Beethoven
Egmont, Op.84 – Overture
Brahms
Violin Concerto in D, Op.77
Franck
Symphony in D minor
Tianwa Yang (violin)
Royal Philharmonic Orchestra
Cristian Mandeal
Reviewed by: Colin Anderson
Reviewed: 23 September, 2014
Venue: Cadogan Hall, London
Following an imposing and individual account – trenchant and thrilling (if with too polite timpani) – of the Overture taken from Beethoven’s music for Egmont, and reminding of what a creative conductor Cristian Mandeal is, Tianwa Yang made her UK debut with Brahms’s Violin Concerto.

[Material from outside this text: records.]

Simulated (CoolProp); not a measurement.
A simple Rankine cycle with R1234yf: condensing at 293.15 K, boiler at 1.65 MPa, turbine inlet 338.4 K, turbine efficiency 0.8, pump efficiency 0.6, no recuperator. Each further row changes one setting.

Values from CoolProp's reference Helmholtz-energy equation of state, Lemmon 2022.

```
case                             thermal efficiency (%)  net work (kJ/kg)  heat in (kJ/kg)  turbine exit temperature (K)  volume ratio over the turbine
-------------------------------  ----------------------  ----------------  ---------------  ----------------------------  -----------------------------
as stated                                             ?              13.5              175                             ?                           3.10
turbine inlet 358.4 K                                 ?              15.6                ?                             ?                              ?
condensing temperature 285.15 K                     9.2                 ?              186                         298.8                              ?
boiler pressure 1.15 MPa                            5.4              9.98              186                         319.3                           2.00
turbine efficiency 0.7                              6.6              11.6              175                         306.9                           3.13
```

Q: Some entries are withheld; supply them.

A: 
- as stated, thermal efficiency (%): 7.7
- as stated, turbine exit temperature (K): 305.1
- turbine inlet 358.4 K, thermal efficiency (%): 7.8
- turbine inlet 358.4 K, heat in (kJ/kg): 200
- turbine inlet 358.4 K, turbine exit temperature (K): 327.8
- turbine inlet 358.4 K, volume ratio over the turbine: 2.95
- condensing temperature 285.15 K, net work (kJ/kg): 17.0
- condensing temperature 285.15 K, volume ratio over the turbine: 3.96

She has already made several recordings for Naxos, including albums devoted to Rihm, Sarasate and Ysaÿe, and this was my first opportunity to hear her. Mandeal and the RPO opened the Concerto with promise and gave a smart and attentive accompaniment throughout. For her part, Tianwa Yang played with confidence, feistiness, a wide dynamic range, bright tone, was soulful and sweet in lyrical passages, and brought much poise, energy and pizzazz to those demanding passages that are sometimes said to be written “against” the violin. Popular and oft-played though this work is, it still has to be mastered by each of its performers: Tianwa Wang has done so and she also made a great deal of Joseph Joachim’s first-movement cadenza: given with plenty of heat and fantasy. The slow movement, launched by John Roberts’s eloquent oboe solo, might have flowed a little more for it became just a little ‘sticky’, and the finale, if well judged in tempo, was somewhat pressured and lacked playfulness in its last measures. Nevertheless, this was impressive overall, the sort of performance that makes Tianwa Yang a ‘one to follow’ artist.
And it was not long before she gave us something else, a generous encore in the form of the Third of Eugène Ysaÿe’s Six Sonatas that make up his Opus 27, all composed in 1923. Ysaÿe (1858-1931) was one of the outstanding violinists of his day. His Sonatas for the instrument are hugely challenging and each one is dedicated to a colleague. Tianwa Yang played the single-movement No.3 (‘Ballade’), dedicated to George Enescu. It’s a remarkable piece, reminding of Bartók. Tianwa Yang (she’s recorded all six pieces) gave a stunning performance, musicianship and technical accomplishment happily married.
Sadly, César Franck’s Symphony in D minor (completed in 1888) has fallen off the radar somewhat, both in terms of recording and certainly in the concert-hall. It deserves far better, for it is a piece of strong ideas and an ingenious – cyclical – design. There was a time when a new version seemed monthly, conductors such as Ansermet, Barbirolli, Bernstein, Boult, Giulini, Karajan, Klemperer, Maazel, Monteux, Paray, Ormandy and Silvestri (et al) keen to take it into the studio.
Clearly Mandeal (born in Romania in 1946) holds Franck’s Symphony in high esteem. He conducted it from memory and moreover dug deep into the music’s fervent beauty (the RPO’s strings were wonderfully silky at the outset) and powerful outreach (although sometimes the searing, brass-dominated climaxes were too much for the compact Cadogan Hall). Poor old Franck (like Ysaÿe, born in Liège): he is often portrayed as writing dry music in a dusty organ loft surrounded by music theses, but his (sole) Symphony is an impassioned and imaginative affair – think of the striking change of colours in the second movement (which serves as both ‘slow’ and lace-effect ‘scherzo’) by his only now introducing a cor anglais and a harp, and the uplift of the exuberant and triumphant finale. Cristian Mandeal (long overdue a return to London, although followers of the Hallé will be more familiar with him) together with a very responsive RPO gave Franck’s Symphony a splendid showcase.